Details are sketchy and ambiguous at best, but Arts and Culture Minister Paul Mashatile gave some insight into the thinking that may be behind it when he said: "We don't want too many young people just loitering – or doing nothing”. This may well be an attempt to defuse the ‘ticking time bomb’ of youth unemployment and thus prevent an ‘Arab spring’ from occurring in South Africa.

Separation of power

In his closing speech to the conference, President Zuma emphasised the principle of the separation of powers between the executive, legislature and judiciary, but added that “the branches of the state are equal parties entrusted with distinct constitutional powers” and that “no branch is superior to others." Zuma is strongly opposed to the judiciary frequently overturning controversial government decisions and policies that have been found to be unconstitutional or legally flawed.

Land reform

Farmers and other land owners will be pleased with the final policy statement that emerged on land reform. It rejected the seizure of land without compensation and reaffirmed the current constitutional position on property rights. The policy resolution held that land should not be confiscated without compensation unless it had been acquired illegally.

However, it also somewhat ambiguously threw out the concept of ‘willing-buyer, willing-seller’ while at the same time retaining the legal status quo which holds that if the state and a private owner cannot reach agreement on compensation for land, a court must determine a reasonable price.

Incompetent & corrupt cadres

Delegates were concerned about the harm done to the image of the ANC by incompetent and corrupt cadres deployed in government and the civil service, including ministers and provincial premiers.

They sent a strong message that they would no longer be protected and proposed that an ANC integrity committee be established that should be able to recall such cadres. It was also proposed that ANC cadres that are on trial for corruption and be forced to vacate their positions during their trial.

Not policy yet

While the policy conference debated and redrafted key policy concepts before adopting them, none of them are official policy yet. They will now be taken back to the ANC branches for further discussions that could result in proposals for changes to be made.
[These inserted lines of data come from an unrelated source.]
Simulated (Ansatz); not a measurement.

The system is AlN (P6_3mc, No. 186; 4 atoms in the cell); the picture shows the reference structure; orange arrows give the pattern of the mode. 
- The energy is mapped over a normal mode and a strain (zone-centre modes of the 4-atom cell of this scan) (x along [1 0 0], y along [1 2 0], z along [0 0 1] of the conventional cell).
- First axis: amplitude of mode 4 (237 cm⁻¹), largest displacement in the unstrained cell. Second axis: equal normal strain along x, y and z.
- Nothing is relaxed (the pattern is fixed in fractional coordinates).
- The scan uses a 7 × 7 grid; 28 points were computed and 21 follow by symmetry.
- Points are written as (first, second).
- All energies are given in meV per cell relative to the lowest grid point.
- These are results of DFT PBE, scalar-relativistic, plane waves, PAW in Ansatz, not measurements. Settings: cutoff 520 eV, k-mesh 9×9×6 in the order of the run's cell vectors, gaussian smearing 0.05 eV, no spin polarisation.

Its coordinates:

Final drafts emerging from the branches through the regional and provincial structures will be taken to the national conference in Mangaung. There, delegates will adopt, adapt or reject them. Only then, will they become official ANC policy that may influence and guide government policy and decisions.

The only certain thing, so far, is that the remainder of the year will see the leadership race in the ANC intensifying significantly – especially now that Zuma has tested the waters and saw his support not being what he had hoped for. This intensified leadership race will inform further development and articulation of ANC policies.